CamelsBR

class neuralhydrology.datasetzoo.camelsbr.CamelsBR(cfg: Config, is_train: bool, period: str, basin: str = None, additional_features: List[Dict[str, pandas.DataFrame]] = [], id_to_int: Dict[str, int] = {}, scaler: Dict[str, pandas.Series | xarray.DataArray] = {})

Bases: BaseDataset

Data set class for the CAMELS-BR dataset by [1].

For more efficient data loading during model training/evaluating, this dataset class expects the CAMELS-BR dataset in a processed format. Specifically, this dataset class works with per-basin csv files that contain all timeseries data combined. Use the preprocess_camels_br_dataset() function to process the original dataset layout into this format.

Parameters:
  • cfg (Config) – The run configuration.

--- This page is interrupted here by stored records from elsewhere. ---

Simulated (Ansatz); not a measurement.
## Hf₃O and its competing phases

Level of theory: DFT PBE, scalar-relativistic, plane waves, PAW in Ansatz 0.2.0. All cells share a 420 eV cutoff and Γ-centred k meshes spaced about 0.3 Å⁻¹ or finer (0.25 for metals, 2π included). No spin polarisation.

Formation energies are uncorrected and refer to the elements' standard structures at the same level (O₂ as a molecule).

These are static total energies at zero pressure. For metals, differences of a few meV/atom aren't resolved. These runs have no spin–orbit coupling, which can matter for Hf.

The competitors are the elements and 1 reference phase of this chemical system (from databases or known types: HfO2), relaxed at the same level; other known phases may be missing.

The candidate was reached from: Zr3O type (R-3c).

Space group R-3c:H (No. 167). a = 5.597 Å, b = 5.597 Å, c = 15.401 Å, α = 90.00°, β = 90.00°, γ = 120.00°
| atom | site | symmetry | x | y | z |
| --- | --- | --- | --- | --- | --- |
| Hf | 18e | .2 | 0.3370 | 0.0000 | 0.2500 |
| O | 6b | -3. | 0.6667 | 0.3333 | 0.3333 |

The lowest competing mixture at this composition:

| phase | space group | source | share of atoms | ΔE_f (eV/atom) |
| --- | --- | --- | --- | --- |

  • is_train (bool) – Defines if the dataset is used for training or evaluating. If True (training), means/stds for each feature are computed and stored to the run directory. If one-hot encoding is used, the mapping for the one-hot encoding is created and also stored to disk. If False, a scaler input is expected and similarly the id_to_int input if one-hot encoding is used.

  • period ({'train', 'validation', 'test'}) – Defines the period for which the data will be loaded

  • basin (str, optional) – If passed, the data for only this basin will be loaded. Otherwise the basin(s) are read from the appropriate basin file, corresponding to the period.

  • additional_features (List[Dict[str, pd.DataFrame]], optional) – List of dictionaries, mapping from a basin id to a pandas DataFrame. This DataFrame will be added to the data loaded from the dataset, and all columns are available as ‘dynamic_inputs’, ‘evolving_attributes’ and ‘target_variables’

  • id_to_int (Dict[str, int], optional) – If the config argument ‘use_basin_id_encoding’ is True in the config and period is either ‘validation’ or ‘test’, this input is required. It is a dictionary, mapping from basin id to an integer (the one-hot encoding).

  • scaler (Dict[str, Union[pd.Series, xarray.DataArray]], optional) – If period is either ‘validation’ or ‘test’, this input is required. It contains the centering and scaling for each feature and is stored to the run directory during training (train_data/train_data_scaler.yml).

References

neuralhydrology.datasetzoo.camelsbr.load_camels_br_attributes(data_dir: Path, basins: List[str] = []) pandas.DataFrame

Load CAMELS-BR attributes.

Parameters:
  • data_dir (Path) – Path to the CAMELS-BR directory. Assumes that the subdirectory 01_CAMELS_BR_attributes is located in the data directory root folder.

  • basins (List[str], optional) – If passed, return only attributes for the basins specified in this list. Otherwise, the attributes of all basins are returned.

Returns:

Basin-indexed DataFrame, containing the attributes as columns.

Return type:

pd.DataFrame

neuralhydrology.datasetzoo.camelsbr.load_camels_br_timeseries(data_dir: Path, basin: str) pandas.DataFrame

Load the time series data for one basin of the CAMELS-BR data set.

Parameters:
  • data_dir (Path) – Path to the CAMELS-BR directory. This folder must contain a folder called ‘preprocessed’ containing the per-basin csv files created by preprocess_camels_br_dataset().

  • basin (str) – Basin identifier number as string.

Returns:

Time-indexed DataFrame, containing the time series data (forcings + discharge) data.

Return type:

pd.DataFrame

Raises:

FileNotFoundError – If no sub-folder called ‘preprocessed’ exists within the root directory of the CAMELS-AUS dataset.

neuralhydrology.datasetzoo.camelsbr.preprocess_camels_br_dataset(data_dir: Path)

Preprocess CAMELS-BR data set and create per-basin files for more flexible and faster data loading.

This function will read-in all time series text files and create per-basin csv files containing all timeseries features at once in a new subfolder called “preprocessed”. Will only consider the 897 basin for which streamflow and forcings exist. Note that simulated streamflow only exists for 593 out of 897 basins.

Parameters:

data_dir (Path) – Path to the CAMELS-BR data set containing the different subdirectories that can be downloaded as individual zip archives.

Raises:
  • FileExistsError – If a sub-folder called ‘preprocessed’ already exists in data_dir.

  • FileNotFoundError – If any of the subdirectories of CAMELS-BR is not found in data_dir, specifically the folders starting with 03_* up to 13_*.